In our house, we’ve had discussions and debates over how to best keep the house cool in the summer heat. We’ve discovered that it is usually most effective to open the windows at night to let in the cooler air,  but then close the windows and curtains during the daytime to keep the cooler air in and the summer heat out.  It only works when the previous night’s temperature is significantly cooler.  Last summer, I stayed with a guy in Minneapolis when the temperature were near or above 100 degrees, and I was amazed at how comfortable his house was despite not having air conditioning.

I have a variation of the above “stay cool” practice which admittedly is not the most energy-efficient.  This practice has me running the fans all night to the point where the temperature in my room dips to about 58 degrees F (14 degrees C ) and I’m curled up underneath the quilt.  And then, right before I leave, I shut all the windows and close the door.  It works pretty well.
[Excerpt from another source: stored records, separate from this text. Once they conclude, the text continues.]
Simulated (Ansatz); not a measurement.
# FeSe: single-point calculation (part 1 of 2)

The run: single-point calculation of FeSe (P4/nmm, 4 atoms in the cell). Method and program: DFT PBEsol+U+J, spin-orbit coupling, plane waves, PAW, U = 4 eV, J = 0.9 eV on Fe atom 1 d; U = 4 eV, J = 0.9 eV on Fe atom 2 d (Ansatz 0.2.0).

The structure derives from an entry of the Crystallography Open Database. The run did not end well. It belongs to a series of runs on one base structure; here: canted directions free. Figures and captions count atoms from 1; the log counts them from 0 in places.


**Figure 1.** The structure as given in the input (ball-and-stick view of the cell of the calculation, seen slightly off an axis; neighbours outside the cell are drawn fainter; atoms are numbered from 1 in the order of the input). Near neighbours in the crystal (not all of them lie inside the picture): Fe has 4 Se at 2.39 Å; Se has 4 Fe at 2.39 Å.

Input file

This is not directly due to the summer heat, but Vacation Beard is now gone.  The beard was actually starting to look pretty good–that is, from the viewpoint of six inches away from my face.  Blond hair can often look invisible as facial hair.  While having a webcam converation with a close friend from Japan, I asked her how my beard looked so far, and she couldn’t see it at all.  I thought the beard looked better than the last time I’d tried to grow one. Nevertheless when I looked in the mirror, I found that I could not stop thinking of  Steve Carell’s character in “Little Miss Sunshine,” and that just didn’t fit the image I had of myself.  So I pulled out the razor and shaving cream, and the deed was done within five minutes.